Sunday, April 20, 2014
Easter Sunday of the Resurrection of the Lord
Acts of the Apostles 10:34a, 37-43
Colossians 3:1-4 or 1
Corinthians 5:6b-8
John 20:1-9 or
Matthew 28:1-10 or, at an afternoon or evening Mass, Luke 24:13-35

Today we celebrate the “aha” moment of our faith. This is the most important celebration of the liturgical year. In a very real sense, we celebrate it every day and we think of it whenever we contemplate the meaning of our lives.

Throughout the year, we try to explain it even as we attempt to explain ourselves. On Easter Sunday, the liturgy reminds us that human nature has not changed since the time of Jesus’ followers. The first inclination of Mary Magdalene was to explain. Peter just observed and John simply believed. There is no denying the ultimate fidelity of all three; but, the different ways in which they came to faith is undeniable. Those who gather at the Eucharist on this Easter Sunday sing the “alleluia” of resurrection faith. The paths that they have taken to arrive at this moment are different from one another. Many were baptized as infants and walked in the footsteps of their parents and grandparents before them. Others came to faith as adults and the Lenten season traced the steps of their journey. The road they took seems logical to those who see it from the outside. Yet, we do not know their interior struggles. Like Mary Magdalene, perhaps they fought their own personal demons and the pressures that society placed upon them.

Others who celebrate with us might well have approached Christianity as outside observers who were merely “hedging their bets,” and then — at a crisis point like Peter’s — were moved to make a decision that changed them forever.

Then there are those who instinctively accepted the Word of God from the kind of love that motivated the disciple who called himself “beloved.”

The first reading recounts the powerful witness of Peter — Peter the Observer — who in retrospect can faithfully recount the story of Jesus in a manner similar to our own faith affirmation. It is clear to the apostle now and should, he thinks, be clear to everyone who hears him.

There are other stories — stories not told in the scripture — which live in our own imagination. How did Mary Magdalene tell the tale of resurrection? What would John have said? Though Peter’s sermon was articulate, I think the stories Mary Magalene and John told would have appealed to another group of people.

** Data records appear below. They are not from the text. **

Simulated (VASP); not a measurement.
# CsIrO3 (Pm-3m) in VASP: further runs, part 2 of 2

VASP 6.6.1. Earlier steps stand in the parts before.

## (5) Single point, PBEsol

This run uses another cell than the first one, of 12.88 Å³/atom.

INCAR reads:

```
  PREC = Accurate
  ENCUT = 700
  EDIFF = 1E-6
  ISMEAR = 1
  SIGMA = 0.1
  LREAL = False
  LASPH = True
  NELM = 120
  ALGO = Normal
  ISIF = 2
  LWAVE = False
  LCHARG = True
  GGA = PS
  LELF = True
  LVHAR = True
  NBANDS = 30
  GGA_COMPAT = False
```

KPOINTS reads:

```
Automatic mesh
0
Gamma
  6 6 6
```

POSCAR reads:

Easter Sunday is about celebration. It is about “alleluia-faith.” It is about the mission that belongs to each of us. Our individual stories of faith appeal to different individuals. These are the tales we must tell.

Today we are challenged to retrace the steps that led us to Jesus and to tell others about the journey. We give thanks today for the way the Lord has worked in our lives and for those who have had the courage to tell us how they have been led to believe. We celebrate especially the faith of those who were baptized at the Easter Vigil.